December, 2001

Campuses should be hotbeds of ideas, not just protest

By Avi M. Speigel
from The Christian Science Monitor, November 6, 2001

Harvard University Divinity School Student Avi M. Speigel uses the lopsided polarity he observed on the Harvard Campus after the September 11 attacks to call on students to "not allow disillusionment to breed disengagment." He notes how students' abilities to produce new ideas and dialogue "has often appeared deadlocked in invective" at the campus' peace and patriotism rallies.

He believes, however, that students have a vital role to play in a post-September 11th world and that educational leaders have an obligation to help them to fashion this role. First, he calls for an "America the Beautiful curriculum." Contrary to calls on the right to return to a traditional Western civilization curriculum, however, Speigel believes that this curriculum should "teach students about Sikhs and Muslims as well as Puritans."

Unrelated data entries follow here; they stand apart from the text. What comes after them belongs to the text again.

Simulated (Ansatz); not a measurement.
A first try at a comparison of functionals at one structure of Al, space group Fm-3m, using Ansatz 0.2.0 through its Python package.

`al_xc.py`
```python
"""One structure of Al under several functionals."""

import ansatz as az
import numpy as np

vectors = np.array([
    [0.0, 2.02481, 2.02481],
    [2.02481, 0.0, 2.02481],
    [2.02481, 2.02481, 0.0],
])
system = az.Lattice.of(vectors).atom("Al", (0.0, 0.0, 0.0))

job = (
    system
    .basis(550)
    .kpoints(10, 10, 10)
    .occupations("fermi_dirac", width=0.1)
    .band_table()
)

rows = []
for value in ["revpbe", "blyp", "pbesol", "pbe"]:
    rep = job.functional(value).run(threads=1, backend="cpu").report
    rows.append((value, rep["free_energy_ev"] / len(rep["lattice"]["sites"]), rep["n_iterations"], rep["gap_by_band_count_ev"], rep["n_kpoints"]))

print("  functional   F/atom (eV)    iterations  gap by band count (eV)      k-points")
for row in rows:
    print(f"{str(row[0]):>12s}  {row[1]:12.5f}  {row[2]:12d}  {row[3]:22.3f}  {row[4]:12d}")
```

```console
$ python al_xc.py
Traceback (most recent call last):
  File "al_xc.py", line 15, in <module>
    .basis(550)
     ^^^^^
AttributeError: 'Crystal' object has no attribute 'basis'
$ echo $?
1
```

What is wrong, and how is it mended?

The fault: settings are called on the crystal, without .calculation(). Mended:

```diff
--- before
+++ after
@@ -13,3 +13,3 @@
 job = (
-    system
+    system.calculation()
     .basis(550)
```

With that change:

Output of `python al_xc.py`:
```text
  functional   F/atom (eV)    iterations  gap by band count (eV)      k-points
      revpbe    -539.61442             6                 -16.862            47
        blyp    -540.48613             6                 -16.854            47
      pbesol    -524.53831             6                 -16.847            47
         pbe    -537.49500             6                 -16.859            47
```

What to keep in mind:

Students, Speigel suggests, can use their diverse backgrounds and specialized interests to reinvigorate the national debate, just as well as the Pentagon can plot military strategy. For example, he envisions advertising and public policy students teaming up to combat heroin addiction "using our newfound antipathy for the world's largest opium producer as our catalyst" and cites the sweatshop movement that has mobilized many of America's students. He calls for more meaningful cultural exchange than Baywatch-one of the most popular television programs in Iran.

Spiegel, a two-year veteran of the Peace Corps in Morocco, believes "students should lobby Congress, not for the termination of foreign-student visas…but for their expansion." Indeed, cultural exchange can be seen as an answer to show the face of an America he loves—"…what makes our country stunning…[is] our religious and ethnic diversity"—to the world.